The
good news: I've decided to release the complete story instead of only
Part One this fall and Part Two at some later date.
This
decision came about after finishing the second draft of Part One. I
felt disappointed in it after reading through it this last month. It
just wasn't “it”. And if I felt this way, I'm pretty sure you'd
be disappointed too. Luckily I don't think the reason is what I've
written, but what I've not written.
I intended to split The Lost Star's Sea in two parts. The
first would cover Wil Litang initial adventures as a shipwrecked
spaceer in the endless skies of the Pela, and how he managed to
survive and made a new life for himself in the Pela. Part Two would
then shake that life up by bringing back the lingering questions and
loose threads from The Bright Black Sea and questions raised
in Part One. That, however, isn't going to work. I
found that only half the story isn't enough, even though I had it ending a inportant story arc. Or maybe because of it, since that
ending struck me as trite and cheesy. Too easy.
The
thing is, this story continues the episodic pattern from the first
volume, which is to say, a series of semi-self-contained stories.

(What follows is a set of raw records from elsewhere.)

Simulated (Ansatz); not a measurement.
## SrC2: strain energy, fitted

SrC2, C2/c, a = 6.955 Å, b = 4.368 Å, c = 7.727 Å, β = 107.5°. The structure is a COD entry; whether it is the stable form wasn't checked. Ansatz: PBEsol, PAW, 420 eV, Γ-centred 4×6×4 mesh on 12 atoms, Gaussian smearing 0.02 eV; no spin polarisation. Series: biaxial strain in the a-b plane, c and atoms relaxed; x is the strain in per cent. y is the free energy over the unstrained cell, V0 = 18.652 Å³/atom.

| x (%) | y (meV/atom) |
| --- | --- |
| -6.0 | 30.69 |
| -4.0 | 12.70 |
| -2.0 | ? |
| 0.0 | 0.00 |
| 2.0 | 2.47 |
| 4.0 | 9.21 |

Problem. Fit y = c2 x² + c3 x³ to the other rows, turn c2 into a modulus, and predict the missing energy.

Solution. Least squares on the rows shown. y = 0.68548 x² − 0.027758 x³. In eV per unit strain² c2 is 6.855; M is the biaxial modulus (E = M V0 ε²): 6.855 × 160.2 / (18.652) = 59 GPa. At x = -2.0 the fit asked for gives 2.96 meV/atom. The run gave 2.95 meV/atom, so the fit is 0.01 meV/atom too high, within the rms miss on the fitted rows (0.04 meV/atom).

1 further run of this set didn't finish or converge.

Part One has 3 to 5 of them (depending on how you divide them). This
works best if each episode builds on the larger story arc. But if
that larger story arc is not very evident, as it is in Part One, then
it becomes just a flat recital of this adventure ant that adventure.
(I'm not known for brevity in my writing, and this book will be no
exception, evident by the fact that I'm 180K+ words into the story
and am still laying the ground work, so to speak.) While I hope this
series of adventures are interesting in themselves, they do not
address the questions left hanging at the end of The Bright Black
Sea and when I came to the end of my revisions, I felt sort of
cheated – I'd been promised a story, but only given half of one.
I'm not going to settle for that.
And
if I felt that way, I could only imagine how you might feel. This is
especially true since I've only come to realize that The Lost
Star's Sea might not be the book you're expecting. I knew what I
wanted to do with the next book halfway though writing the last one,
but I'm not sure that I telegraphed that in the story. (Not that I
wanted to.) So that if the story doesn't start out like you expect
and then ends before what you expected ever appears, well, I don't
think you'd be happy. I'm not going to risk that.
I
realize that series writers do this all the time – stringing
stories along, book by book for financial reasons. And readers, at
least some of them, put up with this. I just came across a new
fantasy series, Emperor of the Eight Islands, that is being published
in four volumes – at $9.99 each for 270 page book – so that by
the time readers reach the length of The Bright Black Sea, they'll
have paid $40 for the story. This makes financial sense – assuming
you can keep readers interested enough to reach the final volume, but
my stories are not commercial endeavors (when I can help it), so I
have no incentive to break my long novels into bite size pieces. I can afford to present
them in the best way possible, as a complete story.
By
deciding to publish the whole story in one volume, I now must begin
daydreaming up what happens in the second half of the story,
something I'd not ventured to do until now. It can be hard. When you're
half a million words into a story, the characters no longer do what
you want them to. They have character. And I'm a stickler for
avoiding plot holes. Action must flow naturally. Characters may
occasionally do ill advised things, but they can't do obviously
stupid things just to make a nice scene. So coming up with a story
involves a lot of “what-ifs?”. "Would they do that?" and then “Does it make sense?”
I'm hoping to release the complete story by next summer,
if all goes well. But you never know about that. It's the goal.
Hopefully, it will be worth the wait.